Mexican immigrants buy Mexican homes they never live in

Mexican immigrants who live in the United States have for many years been building houses back home in Mexico, despite the slim chance that they will ever be able to go back and live in them. The economy of Mexico is dependent on remittances coming from immigrants  who live in America, with around $25 million having been sent back last year, Univision says.

The non-partisan organization, known as the Migration Policy Institute, says that the formally tracked payments accounted for as much as two percent of the GDP in Mexico. The contribution to the nation’s economy made by PEMEX was $23.4 billion. The Mexican state oil economy and the entire GDP of Afghanistan was just $19.2 billion in the same year.

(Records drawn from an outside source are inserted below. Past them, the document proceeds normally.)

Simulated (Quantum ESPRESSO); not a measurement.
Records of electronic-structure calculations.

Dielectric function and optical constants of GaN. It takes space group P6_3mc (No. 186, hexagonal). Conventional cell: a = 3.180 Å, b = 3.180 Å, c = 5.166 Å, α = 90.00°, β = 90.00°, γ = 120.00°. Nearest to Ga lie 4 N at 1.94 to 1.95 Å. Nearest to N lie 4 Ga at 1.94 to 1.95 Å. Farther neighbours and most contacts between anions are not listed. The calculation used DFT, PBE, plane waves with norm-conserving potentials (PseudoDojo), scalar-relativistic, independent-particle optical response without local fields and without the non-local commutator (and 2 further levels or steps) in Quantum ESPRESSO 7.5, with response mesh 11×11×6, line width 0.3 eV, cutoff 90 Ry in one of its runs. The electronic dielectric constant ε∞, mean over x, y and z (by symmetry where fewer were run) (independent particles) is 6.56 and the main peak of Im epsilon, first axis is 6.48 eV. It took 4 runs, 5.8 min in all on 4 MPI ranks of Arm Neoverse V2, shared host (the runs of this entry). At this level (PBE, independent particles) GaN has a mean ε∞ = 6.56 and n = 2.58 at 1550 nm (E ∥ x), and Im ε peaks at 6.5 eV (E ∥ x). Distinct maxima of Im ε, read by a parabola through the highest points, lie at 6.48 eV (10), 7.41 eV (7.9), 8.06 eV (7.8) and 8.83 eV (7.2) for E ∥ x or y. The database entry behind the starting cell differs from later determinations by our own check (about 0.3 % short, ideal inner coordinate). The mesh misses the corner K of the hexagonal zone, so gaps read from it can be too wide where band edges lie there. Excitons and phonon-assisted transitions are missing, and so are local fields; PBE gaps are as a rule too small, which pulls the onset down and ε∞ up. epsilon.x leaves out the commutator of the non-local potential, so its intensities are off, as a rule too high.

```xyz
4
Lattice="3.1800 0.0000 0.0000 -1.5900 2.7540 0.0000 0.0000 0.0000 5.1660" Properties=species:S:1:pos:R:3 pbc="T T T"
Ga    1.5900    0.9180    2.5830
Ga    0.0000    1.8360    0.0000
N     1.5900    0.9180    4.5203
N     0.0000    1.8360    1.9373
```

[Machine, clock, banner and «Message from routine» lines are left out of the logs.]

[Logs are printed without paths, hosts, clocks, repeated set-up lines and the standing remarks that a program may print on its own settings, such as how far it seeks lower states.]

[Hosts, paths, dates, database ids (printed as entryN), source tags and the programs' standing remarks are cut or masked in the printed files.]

Univision says that one of the biggest problems with depending on remittances is that the money is intended to help with the everyday financial requirements of families. There is still little investment in infrastructure in the type of small rural areas that the immigrants  originate from. The United States is the number one ‘remittance-sending country’ in the world, according to global banking giant BBVA’s research division.

Mexico is the fourth biggest recipient of remittances on the planet, with the United States responsible for 24.3 percent of remittances in the world. Republican Presidential candidate nominee, Donald Trump, wants to use global money transfer companies such as Western Union to force Mexico to pay for a border wall between it and the US by tightening regulations.